Recreation project gains momentum
After a few tentative steps over the past few months, the framers of South Shore’s new Recreation Facilities Master Plan are beginning to take longer strides.
South Lake Tahoe attorney Dennis Crabb, one of a team of consultants hired by El Dorado County, said Tuesday that the first steps have been taken toward obtaining $3 million in federal funds to develop the Meyers landfill recreation area.
“It’s by no means a sure thing, but at least the battle has begun,” Crabb said. “Now comes the hard part.”
State Rep. John Doolittle and Sen. Dianne Feinstein have agreed to carry an appropriation bill to Congress, earmarking $1.5 million for cleanup and an additional $1.5 million for construction at the Meyers site. The 160-acre parcel, near the intersection of U.S. Highway 50 and North Upper Truckee Road, would include four multi-use ball fields and other amenities, such as rest room facilities and storage sheds.
“Right now we’re trying to get a final readout as to what cleanup will be involved, and what shape the actual facilities will take,” Crabb said. “When we have a final package, it will go to Congress; probably sometime in September.
“It’s a good site, with no immediate impact on neighbors. That was one of the real sticking points with the failed Golden Bear Park.”
While approval of federal funding is by no means a sure thing, at least Tahoe’s recreation needs are officially in the mix, Crabb said.
“Tahoe has never had a higher profile in the country than it has right now,” Crabb said. “A lot of eyes were focused on us during the presidential forum, and we feel that in many ways this is ‘Tahoe’s year.’ This is the best time to be (requesting the funds).”
The Recreation Master Plan was adopted in October of last year, and the county officially gave it the go-ahead in December. On Tuesday, the El Dorado County Board of Supervisors approved $55,500 to fund preparation of the plan through the end of June.
The plan has been circulated through the community for the past month, and a steering committee was formed to incorporate the input from the different agencies.
That steering group was dubbed STAR (South Tahoe Alliance For Recreation) and is continuing to examine other potential recreation sites in the South Shore area. The next meeting of STAR will be June 25, and there is a public forum scheduled for sometime in July (date and time to be announced).
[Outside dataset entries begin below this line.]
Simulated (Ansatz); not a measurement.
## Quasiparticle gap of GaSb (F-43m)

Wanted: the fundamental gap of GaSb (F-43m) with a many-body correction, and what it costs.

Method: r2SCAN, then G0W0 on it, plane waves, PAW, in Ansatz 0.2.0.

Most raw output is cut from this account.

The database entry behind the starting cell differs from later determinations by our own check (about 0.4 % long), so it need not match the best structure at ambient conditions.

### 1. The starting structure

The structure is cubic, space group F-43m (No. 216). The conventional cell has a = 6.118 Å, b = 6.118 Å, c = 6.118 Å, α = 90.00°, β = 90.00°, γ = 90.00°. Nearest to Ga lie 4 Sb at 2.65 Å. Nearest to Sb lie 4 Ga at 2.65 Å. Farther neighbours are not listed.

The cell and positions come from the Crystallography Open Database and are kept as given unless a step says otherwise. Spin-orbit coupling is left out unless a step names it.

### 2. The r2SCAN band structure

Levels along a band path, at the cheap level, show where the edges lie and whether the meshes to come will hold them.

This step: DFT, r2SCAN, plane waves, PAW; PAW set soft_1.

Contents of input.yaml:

STAR also wants to develop two other sites in South Shore as recreation facilities.
Lake Tahoe Community College has received state funding to construct a field house at the proposed recreation area adjacent to the college campus, on Al Tahoe Boulevard. Already approved on that site are the construction of two ball fields.
Also, a 30-acre parcel of Santini-Burton land in Tahoe Paradise on the west end of Lake Baron is undergoing preliminary soil analysis by the TRPA. The site, which could accommodate three ball fields, has some environmental problems, but was recently approved for expansion after Rep. Doolittle approved a transfer for other land in El Dorado County that is in greater need of conservation.
Also down the road is proposed development of a 16-acre site adjacent to the Caltrans snow dump at the end of Sierra Boulevard, which would accommodate multi-use ball fields and three basketball courts.
Another priority in the Master Plan is a new bike trail system, which would incorporate portions of an existing trail, placed away from U.S. Highway 50.
“The vision is a trail that runs from the base of Echo Summit to Stateline,” Crabb said.